You may have heard about the Equifax breach in which hackers got access to Social Security numbers of up to 143 million people — probably including you and me. Looks like some Equifax executives may have profited (or at least avoided losses) on the news:
Three Equifax Inc. senior executives sold shares worth almost $1.8 million in the days after the company discovered a security breach that may have compromised information on about 143 million U.S. consumers.
The trio had not yet been informed of the incident, the company said.
The credit-reporting service said late Thursday in a statement that it discovered the intrusion on July 29. Regulatory filings show that three days later, Chief Financial Officer John Gamble sold shares worth $946,374 and Joseph Loughran, president of U.S. information solutions, exercised options to dispose of stock worth $584,099. Rodolfo Ploder, president of workforce solutions, sold $250,458 of stock on Aug. 2. None of the filings lists the transactions as being part of 10b5-1 scheduled trading plans.
You probably will not be surprised to learn that the stock plummeted today on the announcement. Had these executives held on to the stock, they would have lost a lot of money. But instead, knowing about the breach, they sold the stock before the breach was announced.
It sounds outrageous, but the company claims that the sales represented “a small percentage of their Equifax shares.” Different people define “small” differently. I have a feeling the SEC will be taking a close look at this. If there were hijinks, someone might be going to prison. (Then again, maybe these dudes are members at one of Trump’s golf clubs and will skate. You never know!)
It is an interesting question whether insider trading should be illegal. The fact that we may recoil at it does not mean it is necessarily bad for society. And there are rational arguments that suggest that insider trading is a good thing, because it helps spread information. As economist Bob Murphy says:
In a nutshell, insider trading is beneficial because it moves market prices closer to where they ought to be. Those profiting from “inside knowledge” actually share that knowledge with the rest of the world through their buying and selling.
Murphy argues that if you parse out who actually loses when insider trading occurs, it’s not the public at large, but just other investors who might have done better through dumb luck. Meanwhile, when insiders profit from their greater knowledge, that knowledge is spread, to the benefit of the public.

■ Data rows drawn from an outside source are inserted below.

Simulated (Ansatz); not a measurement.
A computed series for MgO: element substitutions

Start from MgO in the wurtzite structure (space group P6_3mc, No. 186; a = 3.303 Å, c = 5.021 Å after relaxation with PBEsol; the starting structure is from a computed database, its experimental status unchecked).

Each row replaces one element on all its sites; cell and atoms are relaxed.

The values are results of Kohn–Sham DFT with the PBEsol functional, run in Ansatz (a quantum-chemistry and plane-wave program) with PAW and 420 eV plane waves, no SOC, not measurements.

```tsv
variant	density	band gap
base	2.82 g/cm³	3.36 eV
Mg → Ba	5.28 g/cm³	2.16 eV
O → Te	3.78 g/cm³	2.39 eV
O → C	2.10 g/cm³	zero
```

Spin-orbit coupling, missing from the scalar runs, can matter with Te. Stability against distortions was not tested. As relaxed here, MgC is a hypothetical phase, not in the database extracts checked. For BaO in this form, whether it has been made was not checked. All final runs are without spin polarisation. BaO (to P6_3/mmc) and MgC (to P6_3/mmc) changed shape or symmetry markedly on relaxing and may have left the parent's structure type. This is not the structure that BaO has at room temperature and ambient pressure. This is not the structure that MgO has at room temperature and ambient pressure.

Consider these facts from the above story: the company discovered the breach on July 29 — and we are just hearing about it today, on September 7. Was there a cover-up due to embarrassment, or a desire to minimize the company’s damages, to the detriment of the public? Perhaps. On the other hand, there might have been good law-enforcement related reasons for the delay:
The Atlanta-based company declined to comment on that delay or anything else beyond its published statement. It’s not unusual for U.S. authorities to ask a company hit in a major hack to delay public notice so that investigators can pursue the perpetrators.
And yet, that is cold comfort to anyone who is harmed by the breach, yet could have protected themselves over the last month. Perhaps allowing insider trading could have helped communicate news of the breach faster, even if the company — for legitimate or illegitimate reasons — kept the knowledge of the breach closely guarded.
Since I am not a securities law expert, I am also puzzled by exactly what it means to profit from insider knowledge, and where the line is drawn. If you sell your shares before announcing the breach, you’re probably profiting from the insider knowledge. But what if you set up one computer (or even browser tab) to effect a sale of stock, and set up another computer (or browser tab) to send a press release about the breach? Either can be accomplished by the push of a button. If you press the buttons in rapid succession — but press the button to send the press release first — have you profited from the insider information? Probably. So how long do you have to wait?
There may be settled answers to these questions. But I don’t know what they are — and if there are, chances are that the rules don’t make a whole lot of sense.
All this theoretical talk aside, I still kinda want to see these executives suspended above a vat of boiling oil by a sturdy cord wrapped firmly around their testicles.
Would that benefit society? Maybe not. But those of us who have almost certainly had their personal information stolen might consider it a very worthwhile project.